The interest in this model of random motion is not based on any particular application but instead as a toy model for other more complicated self-interacting random walks which are not yet as well understood.
Excited random walks are sometimes called cookie random walks since one can give the following "cookie" interpretation to the dynamics. When the walker starts out, there are $M$ cookies at each site. As the walker moves around he eats a cookie every time he visits a site. When he is at a site with at least one cookie left, he eats a cookie which gives him some "excitement" which makes him move to the right with probability $p$ or left with probability $1-p$ (top and left above). On the other hand, if the walker returns to a site where he has already eaten all the cookies, then there is no "excitement" left and he moves right/left with probability $1/2$ each (right above).

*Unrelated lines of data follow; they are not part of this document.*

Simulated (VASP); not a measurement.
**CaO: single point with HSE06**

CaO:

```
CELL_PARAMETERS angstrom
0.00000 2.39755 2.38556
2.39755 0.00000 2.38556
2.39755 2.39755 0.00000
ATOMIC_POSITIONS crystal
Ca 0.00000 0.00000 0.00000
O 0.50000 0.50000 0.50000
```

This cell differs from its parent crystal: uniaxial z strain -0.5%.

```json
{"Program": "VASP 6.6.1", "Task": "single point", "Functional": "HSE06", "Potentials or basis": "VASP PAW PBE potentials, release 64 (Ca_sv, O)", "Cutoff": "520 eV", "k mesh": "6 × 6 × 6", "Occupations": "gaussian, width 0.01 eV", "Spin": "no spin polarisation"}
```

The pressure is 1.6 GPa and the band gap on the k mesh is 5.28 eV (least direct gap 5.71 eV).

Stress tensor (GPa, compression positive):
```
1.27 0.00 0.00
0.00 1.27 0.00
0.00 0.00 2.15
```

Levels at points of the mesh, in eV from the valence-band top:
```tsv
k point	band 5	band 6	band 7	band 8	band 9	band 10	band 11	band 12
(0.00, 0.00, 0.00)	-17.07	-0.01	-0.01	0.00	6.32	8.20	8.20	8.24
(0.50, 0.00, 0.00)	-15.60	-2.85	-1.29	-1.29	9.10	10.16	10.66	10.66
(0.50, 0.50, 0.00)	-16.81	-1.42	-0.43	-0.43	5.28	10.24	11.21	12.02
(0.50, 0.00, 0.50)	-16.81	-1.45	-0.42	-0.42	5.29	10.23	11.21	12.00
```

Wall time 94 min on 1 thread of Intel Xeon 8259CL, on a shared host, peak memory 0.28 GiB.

Since self-interacting random walks are non-Markovian processes, this generally makes their study very difficult.
Somewhat surprisingly, however, a great deal about the behavior of excited random walks is known and many of the results depend on the simple, explicit parameter $\delta = M(2p-1)$. For instance, the following explicit criteria for transience and positive limiting speed are given by the parameter $\delta$.
The walk is transient to the right (i.e., $P(X_n \rightarrow +\infty) = 1$) if and only if $\delta>1$.
The limiting speed of the walk $\vp = \vp(M,p) = \lim_{n\rightarrow\infty} \frac{X_n}{n}$ is positive if and only if $\delta>2$.
Project #1: The limiting speed of excited random walks
While the criterion for positive speed ($\delta = M(2p-1) > 2$) is explicit, there is unfortunately not yet an explicit formula for the speed $\vp(M,p)$ when it is non-zero. There are several interesting research projects related to better understanding the speed function $\vp(M,p)$.
Explicit upper/lower bounds.
While there are no explicit formulas for the speed of excited random walks, there is a probabilistic formulation of the speed. However, using this formula to compute the speed would require identifying the stationary distribution of a certain Markov chain on $\Z_+$; somewhat surprisingly, this has eluded all efforts thus far.
While an explicit characterization of the speed is currently out of reach, students in the 2016 PRiME program developed methods for obtaining explicit upper and lower bounds on the speed. They implemented their methods in the case of $M=3$ cookies per site to obtain very tight bounds on the speed function. It remains to see how well these methods work when there are $M\geq 4$ cookies per site.
The above figure shows various estimates and rigorous upper and lower bounds for the speed function $\vp(3,p)$. The blue dots represent precise estimates of the true speed. The other curves represent various rigorous upper and lower bounds for $\vp(3,p)$. The best upper and lower bounds are given by the solid green and red curves, respectively (note that these bounds are almost indistinguishable from each other and from the estimates given by the blue dots).
Qualitative properties.
Even if one cannot explicitly compute the speed, one still may be able to use the probabilistic formulation of the speed to explore certain qualitative properties of the speed. For instance, one may consider the following questions.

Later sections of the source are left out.